DEMOCRACY AND SUSTAINABILITY
December 28th, 2009 by Darin RobbinsA process toward democracy is also a process toward sustainability, and the two approaches support each other through an emphasis on immanent structures.
Democracy and sustainability have been two important elements within various leftist movements for at least the past twenty years. They have been addressed separately involving very vital issues of the environment and empowerment of the people, but there is also a deep connection between the two that may not be obvious at first. Some have argued that true sustainability is possible only through a unilateral top-down type of public management, but the goals that can be achieved through sustainability are most compatible with a democratic society. It is important to describe the characteristics of democracy and sustainability in order to see how they can converge and complement each other in such a way as to realize justice and the survival of ecosystems in tandem.
The nature of a true and authentic democracy must be distinguished from democracy used as a way to manage or regulate the will of the people. When democracy is seen only through a representative government, it diminishes its potential as a tool for free agency. Representation is a form of political alienation that assumes that one representative can encompass the multiple wills of many constituents. Their opinion is removed from their direct choice, homogenized into one mandate from the people, and presented back to them as it ignores or marginalizes the minority opinion. It is impossible for the diversity of constituents to be properly personified by one representative alone. A reliance on representation constructs an artificial majority opinion that serves to reproduce the overall government structure much more than express what people actually want in their government. In contrast, direct democracy is the equal distribution of power. Direct democracy does not rely on representation to be able to mediate between each individual and the collective identity, and the immanent structure that is direct democracy is a balance between freedom and equality. Democracy in this sense is a particular expression of the political sphere that is set within the general background of the social field.
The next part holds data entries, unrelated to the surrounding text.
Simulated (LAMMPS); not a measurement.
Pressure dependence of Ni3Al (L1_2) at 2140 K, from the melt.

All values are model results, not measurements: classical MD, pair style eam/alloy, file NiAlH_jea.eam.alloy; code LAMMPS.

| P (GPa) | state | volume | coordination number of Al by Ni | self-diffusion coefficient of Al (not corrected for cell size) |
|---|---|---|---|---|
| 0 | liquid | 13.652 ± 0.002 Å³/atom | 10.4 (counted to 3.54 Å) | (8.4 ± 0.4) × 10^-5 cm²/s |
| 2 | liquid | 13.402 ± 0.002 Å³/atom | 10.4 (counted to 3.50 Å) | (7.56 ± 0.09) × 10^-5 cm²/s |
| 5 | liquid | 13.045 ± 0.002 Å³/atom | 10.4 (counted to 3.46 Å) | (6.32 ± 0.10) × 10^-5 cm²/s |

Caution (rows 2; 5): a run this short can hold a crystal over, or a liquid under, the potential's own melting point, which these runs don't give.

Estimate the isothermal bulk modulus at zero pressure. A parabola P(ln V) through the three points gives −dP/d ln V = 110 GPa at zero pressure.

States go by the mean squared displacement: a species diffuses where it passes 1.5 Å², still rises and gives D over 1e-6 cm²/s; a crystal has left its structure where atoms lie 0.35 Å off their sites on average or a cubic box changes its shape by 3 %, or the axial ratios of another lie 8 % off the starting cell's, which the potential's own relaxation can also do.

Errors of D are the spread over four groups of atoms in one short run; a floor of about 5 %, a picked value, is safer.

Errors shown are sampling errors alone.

Sustainability can follow the same pattern of immanence. Growth, as the antithesis of sustainability, is the reproduction of hierarchy that in turn appropriates the surplus that is produced. The development of a model of growth expands the systems that people become dependent upon. When growth reaches a limit, the widespread structural collapse can have great effects on the environment and the people within it. However, sustainability promotes the idea that the natural world is the life support system for all life, organized as a finite whole made up of consistent parts. Each ecosystem is such a finite whole that tries to achieve dynamic equilibrium. Dynamic equilibrium is when recurring inequalities or imbalances in a system are able to stabilize, and this stabilization is not eternal but must also be recurring in order to make corrections in the system. This dynamic equilibrium can also be described as a mixture of partial difference and partial equivalence within the system. Sustainability is a particular expression of extropy, also known as reverse entropy, within the general background of entropy. Sustainability is the self-organization of an ecosystem. Just as democracy is a specific and immanent political organization, sustainability is a specific and immanent ecological organization.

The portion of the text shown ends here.